From Daily Mail online: Underwater oil rig 'factories' planned to beat catastrophic Arctic ice storms
Oil companies are planning to create huge factories on the sea bed of the Arctic ocean in a bid to prevent extreme weather conditions from hampering their work.
The giant underwater oil and gas plants will contain all the machinery needed to extract fossil fuels from beneath the waves.
It is hoped the rigs would be serviced by a fleet of manned submarines.
According to The Sunday Times, although oil companies already have some of their machinery underwater, the aim now is to move all of it to the seabed.
The plans, however, are likely to prove controversial with environmental campaigners who would be concerned of an underwater disaster, such as an oil spill.
The idea behind the seabed rigs is to protect them from ice and storms which batter the Arctic.
This includes seas which freeze in winter and icebergs which can completely destroy a ship or a rig.
One of the drawbacks would be that servicing of the factories would still need to be carried out by ships - which would also be hampered by the poor weather conditions.
Now plans have emerged to use submarines instead which would be 130ft long and able to descend to depths of 1,500ft.
They would be able to operate beneath the ice and during storms for weeks on end and would carry between 10 and 14 people.
The plans for the special submarine were unveiled at the Arctic Frontiers conference in Tromso, Norway, last week.
Tor Berg, who is a principal research engineer at the Norwegian Marine Technology Research Institute in Trondheim, is designing the vessel.
He told The Sunday Times: 'The Arctic has enormous fossil fuel reserves but there are huge problems in getting the oil and gas out safely.

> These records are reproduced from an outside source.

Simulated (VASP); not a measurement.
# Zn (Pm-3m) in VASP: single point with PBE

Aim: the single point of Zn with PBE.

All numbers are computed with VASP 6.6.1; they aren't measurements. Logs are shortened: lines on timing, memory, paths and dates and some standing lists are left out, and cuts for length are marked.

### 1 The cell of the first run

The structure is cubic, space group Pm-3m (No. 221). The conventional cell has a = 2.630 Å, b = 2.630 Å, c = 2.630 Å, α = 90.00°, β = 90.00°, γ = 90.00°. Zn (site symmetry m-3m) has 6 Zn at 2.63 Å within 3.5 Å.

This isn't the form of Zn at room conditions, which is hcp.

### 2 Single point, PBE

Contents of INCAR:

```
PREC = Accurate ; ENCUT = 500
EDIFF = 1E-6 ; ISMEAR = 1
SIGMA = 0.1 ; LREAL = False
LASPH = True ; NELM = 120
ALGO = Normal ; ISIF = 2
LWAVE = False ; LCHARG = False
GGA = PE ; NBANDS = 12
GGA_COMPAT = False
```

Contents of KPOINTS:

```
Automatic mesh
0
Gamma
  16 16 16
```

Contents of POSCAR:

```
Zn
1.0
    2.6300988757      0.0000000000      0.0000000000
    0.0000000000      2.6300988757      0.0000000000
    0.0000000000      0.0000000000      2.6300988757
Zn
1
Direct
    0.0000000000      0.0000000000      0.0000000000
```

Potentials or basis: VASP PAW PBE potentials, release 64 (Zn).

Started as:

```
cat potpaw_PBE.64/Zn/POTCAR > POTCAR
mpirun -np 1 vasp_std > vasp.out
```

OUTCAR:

'A submarine can work under the ice and storms for weeks at a time making sure that these installations are installed properly and work safely.'
It is thought the submarine could help exploit the Barents Sea, which is home to huge untapped gas and oil reserves.
This has resulted in the Norwegian state oil firm Statoil showing an interest in the new vessels.
The firm already has about 500 wells which are fixed to the seabed.
The equipment is connected to land by electrical cables and pipes, which take the oil and gas to the shoreline.
Problems arise, however, when there are difficulties with the machinery.
Remote-controlled unmanned submarines are normally sent out but when the weather conditions are poor, they are unable to operate.
This can result in enormous extra costs for oil companies.
Bjornar Svenning, a research engineer working on the project, said: 'Such severe conditions can make it impossible to operate conventional oil-drilling equipment, what's more, when they do operate, the risk of a disaster, perhaps resulting in a oil spillage, are sharply increased.'
But the team behind the plans say a submarine could operate for weeks underwater without suffering similar problems.
The US Geological Survey says the Arctic contains oil equivalent to at least 13 per cent of the world's known reserves.
For gas, this is believed to be about 30 per cent.